Golden straw, rusty metal, chartreuse, grey pavement...
down the lane, amongst the fields,
a canal running in back,
Willow creek over yonder.
Leaves tumbling down faster than we can rake them.
My mother loves to garden, but at 81 she is slowing down, but her slow pace is still faster than any of my good days.
As it is raining, we are in the living room around the fireplace, as my Mom talks Thanksgiving recipes: "Cranberry pie? How does that sound?" Meanwhile Chelsea is making a list. My nieces pulled a prank on Mr. Espresso. They put uncooked pasta shells under the toilet seat. When he sat down on it, they cracked and he thought he broke it. Never a dull moment.
Mom made Chocolate chip cookies. At church they served donuts. I am on a sugar high.
It is hard to hold that I have been away longer than I have lived here, a place I call home. Life looks the same: The ranch, the town, the rice fields, the sky, the distant Sierras, the birds lining up on the telephone wires, the cards going around the table, the aroma from the oven, my mom's sassy personality, my bedroom in the back of the house.
And yet nothing is the same.
Watering my soul.
After seeing many videos of my niece Marie (a Senior in high school) and my Godchild/Nephew George (a Freshman in high school) I finally saw them last night rocking out on the high school field.

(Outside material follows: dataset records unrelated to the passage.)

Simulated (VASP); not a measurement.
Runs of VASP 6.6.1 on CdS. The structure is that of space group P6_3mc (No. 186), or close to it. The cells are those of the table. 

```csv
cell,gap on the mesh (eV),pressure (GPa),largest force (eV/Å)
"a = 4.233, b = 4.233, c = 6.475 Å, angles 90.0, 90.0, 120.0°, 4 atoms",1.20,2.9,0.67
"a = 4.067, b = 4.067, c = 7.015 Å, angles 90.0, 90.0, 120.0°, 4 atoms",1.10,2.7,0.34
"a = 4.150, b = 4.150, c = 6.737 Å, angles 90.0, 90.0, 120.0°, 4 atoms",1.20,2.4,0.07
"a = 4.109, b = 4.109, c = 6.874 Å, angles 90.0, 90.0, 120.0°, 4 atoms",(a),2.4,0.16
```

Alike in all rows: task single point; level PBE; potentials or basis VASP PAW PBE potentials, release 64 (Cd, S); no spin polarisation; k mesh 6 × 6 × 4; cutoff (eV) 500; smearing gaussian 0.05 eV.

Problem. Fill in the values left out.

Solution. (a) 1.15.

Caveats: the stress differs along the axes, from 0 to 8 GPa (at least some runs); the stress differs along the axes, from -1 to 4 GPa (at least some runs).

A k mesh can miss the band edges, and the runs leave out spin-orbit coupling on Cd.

The last three years in row I was been crazy enough to do a slumber party with the seven youngest nieces and nephews in my family. Let me just say that crazy isn't saying it enough. This year I am not so nutty, and refused to even let love get in my way in doing another slumber party. Staying up all night with seven fun loving kids is just not in me this year. I wish it were not true, but no way.
So instead two of them came over and slept in the living room while I slept far away happily. They said they made noise and stayed up, but I did not hear them. Whew.
This morning my mom woke up with the chickens and made waffles, cream puffs, popcorn balls... enough to make me wonder if the scale will tip when I get on it. Sacha gained 12 pounds when he came home last! He seemingly lost it over night once he was in France. The girls are making thumb print cookies. Does the baking ever end around here? No.
All that baking, how can I still have room for anything else?
Sacha sent me this photo, standing on top of the Arc de Triomphe.
What are you up to this afternoon?
Whenever we come home, whether it is Sacha, Chelsea or I we always crack and shell walnuts, and we are at it again. Three hours later several bags full.
Indian summer, or should I say summer going into late Fall.
Mr. Espresso cracked the walnuts and we shelled them.
When a handful cost 7 euros in France, we crack a couple pounds worth to take back with us.
Do you have a recipe using walnuts that you would like to share?
Pesto with walnuts is one of my favorite usage, or endive/roquefort/walnut tart... and you?
When you live in a foreign country rather than the one you know as home, there are certain things you expect will be different, unusual, far from the norm of what you are accustom to. Those big things like language, culture, food... those big things that are necessary to understand and help one to feel like they fit in. One doesn't expect to be thrown off by the little things such as how to open a door, toilet paper, signatures, hand shakes, ice cubes, you know the little things that you don't expect to be different but are and catch you off guard the first time you encounter them.
When you live in a foreign country you will learn the language, learn their culture, cook their food, sing their songs and eventually laugh at their jokes. But when you first live in a foreign country you will miss the smallest things from back home the most... for me the things I missed the most where so silly I can hardly bring myself to tell you... let's just say you will miss the smallest things because it is easier to cope with than feeling your heart breaking because you aren't there for your Mother's birthday, or your niece's birth, or your best friend's wedding, or a memorial for your cousin who died, nor any of the unending list of important dates that will come every month for the rest of your life.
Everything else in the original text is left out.